Leesburg Today recently published a series of excellent articles written by Margaret Morton about Washington Dulles International Airport to commemorate the airport’s 50th anniversary. In one of those articles, Morton focused on former Virginia Senator Charles L. Waddell, who was one of Dulles Airport’s greatest champions over the years.
Those who are new to Loudoun County may not be aware of Waddell’s long political career – first as a member of the Loudoun County Board of Supervisors starting in the late 1960s, then as an influential member of the Virginia Senate for 27 years. As chairman of the Senate Transportation Committee, then as a member of the Finance Committee, he used his influence to help fund improvements at Dulles, enact land use decisions to protect its future growth, and improve road access to the airport.
Among his legacies are the Route 28 Transportation Tax District, which helped transform a two-lane road to a modern highway with multiple interchanges; airport improvements funded by the private sector through the Washington Dulles Task Force; and the Dulles Greenway, which was made possible by legislation he sponsored in 1988.

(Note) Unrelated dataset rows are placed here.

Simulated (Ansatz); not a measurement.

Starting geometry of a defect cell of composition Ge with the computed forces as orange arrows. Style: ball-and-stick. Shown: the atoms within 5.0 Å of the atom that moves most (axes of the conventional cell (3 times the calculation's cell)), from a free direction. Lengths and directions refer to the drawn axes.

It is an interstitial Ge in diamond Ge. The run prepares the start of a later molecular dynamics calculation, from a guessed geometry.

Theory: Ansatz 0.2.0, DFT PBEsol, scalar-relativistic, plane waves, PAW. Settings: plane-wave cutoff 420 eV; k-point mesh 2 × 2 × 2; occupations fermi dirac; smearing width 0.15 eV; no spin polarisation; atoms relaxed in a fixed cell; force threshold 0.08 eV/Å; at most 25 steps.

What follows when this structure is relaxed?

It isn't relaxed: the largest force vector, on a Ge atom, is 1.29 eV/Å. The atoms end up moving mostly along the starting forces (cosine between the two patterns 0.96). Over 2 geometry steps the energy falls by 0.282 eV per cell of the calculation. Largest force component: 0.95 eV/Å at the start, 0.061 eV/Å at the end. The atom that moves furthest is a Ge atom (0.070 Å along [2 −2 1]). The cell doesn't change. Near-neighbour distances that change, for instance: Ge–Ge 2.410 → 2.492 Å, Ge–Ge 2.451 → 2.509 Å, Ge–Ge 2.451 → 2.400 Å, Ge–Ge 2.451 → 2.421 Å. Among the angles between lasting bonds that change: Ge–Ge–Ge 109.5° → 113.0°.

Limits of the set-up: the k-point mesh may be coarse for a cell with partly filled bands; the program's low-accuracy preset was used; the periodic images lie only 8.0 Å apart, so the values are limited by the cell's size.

Waddell’s political and professional careers were intertwined, as Morton pointed out in her story. A longtime official for American Airlines, he transferred to Dulles Airport just four months after the airport was dedicated on Nov. 17, 1962.
Waddell, now 80 and retired from politics, shared some more anecdotes. They help paint a colorful picture of his years working at the airport and serving as its champion.
Some of those stories illustrate the slow pace of business at the airport in its early days. “Local young boys from the Sterling area would drag race on the two-mile runways before the airport actually opened,” he said.
“Most of the airlines featured a softball team and played their games at the nearby Sterling School at Church Road and Sully Road (Route 28),” Waddell said. “We sometimes practiced in the west employees’ parking lot or in front of the Dulles Fire House.”
Waddell said that Air Force One, the President’s airplane, would often come out from Andrews Air Force Base in the ‘60s and ‘70s to do “touch and go’s“ on the airport’s long runways.
Since jet travel was still relatively new then, American Airlines offered 40-minute “flight seeing trips” to introduce people to flying.
“It not only helped [American Airlines] but helped Dulles as well to attract customers,” Waddell said. “The flights would take off and proceed down toward Norfolk, back west across Richmond and Charlottesville, and then northward up the Shenandoah Valley and back into Dulles, he said. The cost of a round-trip ticket was just five dollars.
Before Dulles Airport was placed under control of the Metropolitan Washington Airports Authority in the 1980s, it faced opposition from Maryland legislators who were fighting to have Baltimore Friendship Airport(now Baltimore-Washington Thurgood Marshall International Airport) designated as one of the Washington, D.C., airports, Waddell said.
“After being elected to the Loudoun Board of Supervisors in 1967, I remember participating in meetings which included the two Maryland Senators and the Maryland Aviation Administration, and they all made it clear that they would oppose most improvements and development at Dulles – and did,” he said.
Waddell also recalled the times in the ‘60s and ‘70s that Dulles Airport was used as a movie set.
“The President’s Analyst was one such movie, and my son Jeff, about 12 years old with a recent foot injury, appeared in a walkthrough background shot with his cane,” he said.
Later, Waddell himself was an extra in Airport 1975, which featured Charlton Heston and other Hollywood stars.
“I checked in Gloria Swanson at the gate and even had a one line speaking part – ‘Welcome aboard and have a nice trip.’” However, Waddell's scene ended up on the cutting room floor because the director instead elected to use another scene of Swanson arriving outside the terminal in her Rolls Royce.
Waddell’s duel role as an airlines employee and state senator occasionally caused some confusion for air travelers.
“Sometimes people would become confused to see me working in passenger service,” he said. “One time a lady in front of [American’s] ticket counter stopped and did double take when she saw me helping direct passengers while in uniform, and exclaimed, ‘Say, didn’t you used to be Charlie Waddell?’ I responded, ‘Yes ma’am, still am.’”
And he still is.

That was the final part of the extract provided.